Безымянные сообщества - страница 13
The Anonymous Community[*]
Why anonymous community? I would first of all like to clarify the meaning of these terms, since they have been extensively used (and perhaps abused) in way too many contexts. They have been assigned a value-judgment, have indeed become domesticated. For community, in its ordinary usage, stands for a group, an identity and a belonging, no matter how fuzzy or indeterminate its actual contours may be. Anonymity, for its part, is something that we, individuals, as members of highly developed societies, are taught to scorn and avoid — the very ethics of social existence demands achievement and success, therefore a radical breakaway from hopeless anonymity. Indeed, what could be worse than remaining just «anyone»?
But let us try to reverse the perspective. Let us try to develop a non-substantive view of community and to speak up for anonymity. Let us come up with an apology of both. In my task I am greatly aided by the already existing thinking on community. I am referring to a constellation of thinkers, itself a community, who have been the first to raise these issues. Bataille, Nancy and Blanchot — a helpful point of reference, the beginning of a thinking of community. (However, as I hope to show later, there are other beginnings, and that is what makes the task so challenging for us today — finding insights related to a different time and place, but already imbued with the same passion, already mapping out a future commonality of thinking, if I am permitted to say so.) These three thinkers have posited a type of adhesion that precedes all socially definable or established forms: a belonging without any guarantee of belonging. Community, according to this reading, always already exists and yet remains unattainable. It exists as the ultimate possibility of cohesion, which no single existing society can ever implement. Or, to be more exact, it harbors this possibility, which reminds of itself in various forms. (According to Nancy, it can be traced in the very myth of community that societies so painstakingly produce and maintain; then in what he calls «literary communism», or the continuity of writing cutting across a variety of literary institutions; also, in the non-dialectical nature of love which poses a challenge to thinking as such; and, finally, in the decline, the disappearance of divine names, which opens onto the advent of nothing other than community.)
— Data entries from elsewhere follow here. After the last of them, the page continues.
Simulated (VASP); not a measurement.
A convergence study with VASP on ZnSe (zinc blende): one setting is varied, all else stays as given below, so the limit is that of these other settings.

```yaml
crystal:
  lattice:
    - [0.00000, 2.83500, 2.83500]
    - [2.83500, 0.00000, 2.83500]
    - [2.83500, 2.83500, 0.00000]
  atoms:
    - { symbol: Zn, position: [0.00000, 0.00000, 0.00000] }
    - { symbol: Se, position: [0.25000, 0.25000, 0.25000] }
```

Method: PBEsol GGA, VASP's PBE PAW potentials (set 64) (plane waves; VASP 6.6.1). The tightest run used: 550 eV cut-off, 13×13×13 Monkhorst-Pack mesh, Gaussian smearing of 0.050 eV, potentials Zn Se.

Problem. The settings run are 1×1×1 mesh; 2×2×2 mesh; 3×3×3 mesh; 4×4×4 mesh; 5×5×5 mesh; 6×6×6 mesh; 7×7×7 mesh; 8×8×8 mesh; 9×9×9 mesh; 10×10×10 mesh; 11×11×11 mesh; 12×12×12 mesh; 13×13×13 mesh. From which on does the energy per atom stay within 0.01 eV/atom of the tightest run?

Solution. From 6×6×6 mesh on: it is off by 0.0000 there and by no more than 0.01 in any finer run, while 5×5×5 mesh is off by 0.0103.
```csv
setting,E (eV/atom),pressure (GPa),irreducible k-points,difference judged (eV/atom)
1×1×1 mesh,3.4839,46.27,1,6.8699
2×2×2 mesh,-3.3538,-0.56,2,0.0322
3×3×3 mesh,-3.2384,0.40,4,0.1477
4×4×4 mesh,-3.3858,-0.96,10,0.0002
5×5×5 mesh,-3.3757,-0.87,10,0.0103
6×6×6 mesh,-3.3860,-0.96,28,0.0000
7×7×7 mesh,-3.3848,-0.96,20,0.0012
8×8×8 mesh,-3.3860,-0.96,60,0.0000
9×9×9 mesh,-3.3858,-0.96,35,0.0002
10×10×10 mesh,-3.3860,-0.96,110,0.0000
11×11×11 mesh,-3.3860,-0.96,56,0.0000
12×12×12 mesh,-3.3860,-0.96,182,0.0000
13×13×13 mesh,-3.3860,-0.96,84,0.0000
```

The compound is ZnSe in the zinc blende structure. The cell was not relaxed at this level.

To sum it up, or to give a new take on the subject, community is that which is devoid of any communitarian «essence». Indeed, no such thing exists. If we think of a «place» for community, it remains «in between» — shapeless, it is rather about the «between», as in the phrase «between us» or «between you and me». An interval which never ceases to create a bond without actually bonding; a touch, provided that it happens at the very limit where singularities (unlike subjects) communicate. However, community is also about questioning communication and communion — and, therefore, about resuscitating the once lost unity, that of non-alienated, «intimate» life. (Here is where Bataille’s problematic predictably comes in: in the blue of noon — a powerful recurring metaphor — the individual remembers: it is some sort of awakening, a déjà-vu, opening onto the lost immanence of being. In this immanence, one might say in this impossible community, men are unaware of the limiting laws of production — they are both «sacred» and «bare».)
In any case, we are invited to think community as having no substance, therefore never reduced to any one of its possible representations, and as resolutely avoiding closure. I would like to pick on these challenging insights in order to suggest a reading of community that will hopefully link it to some of our own basic concerns, given that «we» are historical beings, undergoing a certain moment in our no less historical lives, a moment for which definitions, no matter how tentative, already abound: the post-modern and even the post-postmodern, the post-industrial, the post-historical (another variant of history?), and, on a more modest scale, the post-Soviet itself. I would like to analyze this moment by discussing «anonymous communities», incomplete and indefinable collectives attested to primarily by their fantasy lives.